9.0

Van Morrison: Astral Weeks/His Band and the Street Choir Reissues

Music Reviews Van Morrison
Van Morrison: Astral Weeks/His Band and the Street Choir Reissues

Individual Ratings: Astral Weeks, 10; His Band and the Street Choir, 8.0

In 1968, following a legal battle with his former producer’s widow, Van Morrison was at last free to create music again, and Astral Weeks was released in November of that year. To Morrison’s chagrin, while capturing a few good critical write-ups, the album failed to sell. Time changed that initial judgment, and Astral Weeks is now regarded as a classic. This new expanded reissue adds four previously unreleased bonus tracks; 1970’s His Band and the Street Choir, also being reissued, comes with five previously unreleased bonus tracks.

Astral Weeks opens with the lines “If I ventured in the slipstream/between the viaducts of your dream,” sung in Morrison’s distinctive languid tones. This was the guy who, as lead singer of Them, had previously bawled his way through the likes of “Gloria” and “Baby Please Don’t Go,” then crashed the Top 10 with decidedly poppier “Brown Eyed Girl.” Astral Weeks pursues a different direction. It’s a real hybrid; the bluesy twang of Morrison’s voice, the folk and classical underpinnings of the musical arrangements, the jazz cadences. No wonder it failed in the commercial marketplace; there was no ready category to stuff it into.

Though the album is best experienced as a single piece, some numbers do stand out. “Madame George” unfurls its tale of the enigmatic title character over nearly 10 minutes, as Morrison’s voice lulls you into a dreamlike state (even more so on Take 4 of the song, offered as a bonus track, where his vocal is pushed to the forefront). “Cyprus Avenue” swirls with nostalgic poetry, and the melancholy “Slim Slow Slider” brings the album to an elegiac close.

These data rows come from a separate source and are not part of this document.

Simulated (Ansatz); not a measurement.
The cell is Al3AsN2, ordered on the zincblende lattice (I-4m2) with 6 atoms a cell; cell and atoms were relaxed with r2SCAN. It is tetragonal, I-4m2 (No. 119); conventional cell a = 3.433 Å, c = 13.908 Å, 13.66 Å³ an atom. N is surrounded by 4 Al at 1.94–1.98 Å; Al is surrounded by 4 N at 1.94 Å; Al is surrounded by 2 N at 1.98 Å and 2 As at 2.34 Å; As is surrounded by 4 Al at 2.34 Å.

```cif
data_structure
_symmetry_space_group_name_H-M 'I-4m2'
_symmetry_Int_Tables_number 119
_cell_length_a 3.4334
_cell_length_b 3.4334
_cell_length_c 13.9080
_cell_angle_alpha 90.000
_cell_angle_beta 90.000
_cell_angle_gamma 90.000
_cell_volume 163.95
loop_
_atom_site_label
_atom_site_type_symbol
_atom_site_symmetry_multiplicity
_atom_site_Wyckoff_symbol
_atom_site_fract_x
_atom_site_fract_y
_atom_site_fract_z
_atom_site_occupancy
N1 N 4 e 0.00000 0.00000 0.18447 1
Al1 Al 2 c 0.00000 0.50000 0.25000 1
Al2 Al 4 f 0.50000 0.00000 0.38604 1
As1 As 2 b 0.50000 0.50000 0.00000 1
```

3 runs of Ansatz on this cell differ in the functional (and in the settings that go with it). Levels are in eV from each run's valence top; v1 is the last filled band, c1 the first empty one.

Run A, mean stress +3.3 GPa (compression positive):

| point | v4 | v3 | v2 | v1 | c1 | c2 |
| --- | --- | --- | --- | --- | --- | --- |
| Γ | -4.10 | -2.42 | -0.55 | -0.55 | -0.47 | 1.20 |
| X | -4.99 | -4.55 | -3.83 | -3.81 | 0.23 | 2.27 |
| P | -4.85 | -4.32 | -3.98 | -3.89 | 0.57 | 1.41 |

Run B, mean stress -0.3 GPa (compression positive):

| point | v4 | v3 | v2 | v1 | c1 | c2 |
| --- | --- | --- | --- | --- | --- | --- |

His Band and the Street Choir is a very different album, in both form and feel. There’s no track that’s over five minutes, for example (in contrast, six of Astral Weeks’ nine songs were five minutes or longer). There’s more a bright and breezy pop feel, which makes it far more immediately accessible, from the opening “Domino” (the lyric itself states “I think it’s time for a change”) to the gentle finish of “Street Choir.” In between is a surfeit of light-hearted material, such as “Give Us a Kiss,” which skips along with a carefree ease (and a backing chorus accenting the action with a series of ‘50s-era “bop, bop, bops”), while the gospel influence is obvious on “Call Me Up in Dreamland.” In contrast, slower numbers like “Crazy Face” give Morrison a chance to stretch out more expressively.

These are the bedrocks that founded Van Morrison’s future career in what became dubbed “Celtic Rock.” And his extraordinary voice, beautifully displayed on these two releases, is what has given his music so much resonance, both then and now.